The entrance hall of the State Duma building.

Some State Duma deputies hope $350 is the price for good manners.

A bill submitted to the Duma on Friday would levy fines of up to 10,000 rubles ($350) on bureaucrats who ignore suggestions from people.

Currently, bureaucrats must provide information about the activities of federal, regional and municipal agencies on request — a right granted by the Constitution — and failure to respond comes with a fine of 5,000 rubes.

But people often propose solutions for various problems, only to have their letters ignored by bureaucrats, said Vladimir Pligin, head of the Duma's Constitution and State Affairs Committee, according to Kommersant. The bill will make these proposals harder to ignore, he said, without elaborating.

Bureaucrats are notorious for tardiness, indifference, formalism and rudeness, all of which can be traced back to the Soviet years, when civil servants did not answer to the public and wages and promotions were not linked to performance.
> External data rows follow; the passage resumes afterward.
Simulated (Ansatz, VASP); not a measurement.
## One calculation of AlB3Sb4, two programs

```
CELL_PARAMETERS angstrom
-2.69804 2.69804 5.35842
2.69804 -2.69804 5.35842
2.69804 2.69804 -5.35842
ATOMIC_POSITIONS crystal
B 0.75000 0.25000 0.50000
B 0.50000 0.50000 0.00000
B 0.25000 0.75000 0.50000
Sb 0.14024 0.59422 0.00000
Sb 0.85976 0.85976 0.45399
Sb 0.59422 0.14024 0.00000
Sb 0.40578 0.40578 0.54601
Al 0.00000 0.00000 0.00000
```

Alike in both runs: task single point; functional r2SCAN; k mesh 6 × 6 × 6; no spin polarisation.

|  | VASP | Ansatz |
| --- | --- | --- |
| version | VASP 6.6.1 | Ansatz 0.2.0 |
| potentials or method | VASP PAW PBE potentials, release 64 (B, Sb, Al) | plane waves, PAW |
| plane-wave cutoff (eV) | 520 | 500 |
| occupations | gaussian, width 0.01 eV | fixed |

A 2006 law obliges officials to reply to people's requests within 30 days. In "extreme cases," the period can be doubled.

The reply must also be "to the point," "objective" and "in-depth," and if a person reports a violation of his or her rights, the official reviewing the complaint must take action to remedy it, according to the law. It is also illegal to forward complaints about wrongdoings by officials to the officials accused of committing them.

But these rules are routinely violated, not the least because officials face no direct penalties. People can ask a court to formally order an official to reply, but the law offers no punishment for not complying, Moscow-based lawyer Sergei Dikman said by telephone.

Officials can be reprimanded or even fired for failing to fulfill their duties — which includes handling public requests — but such dismissals have rarely been reported.

People who sustain material or emotional damage over an official's inactivity have to file court complaints to get any compensation, Dikman said.

Darya Sukhikh, an expert with the St. Petersburg-based Institute for Information Freedom Development, said she hoped fines would "stimulate" bureaucrats to answer people's letters.

Dikman also called the proposed fines a "positive" initiative.

No date for a first hearing has been scheduled in the Duma.

Deputy Prime Minister Viktor Zubkov on Friday warned regional officials that they might be fired for failing to prevent wildfires, a 85 billion ruble ($3 billion) disaster that burned an area of 2.3 million hectares, Interfax reported.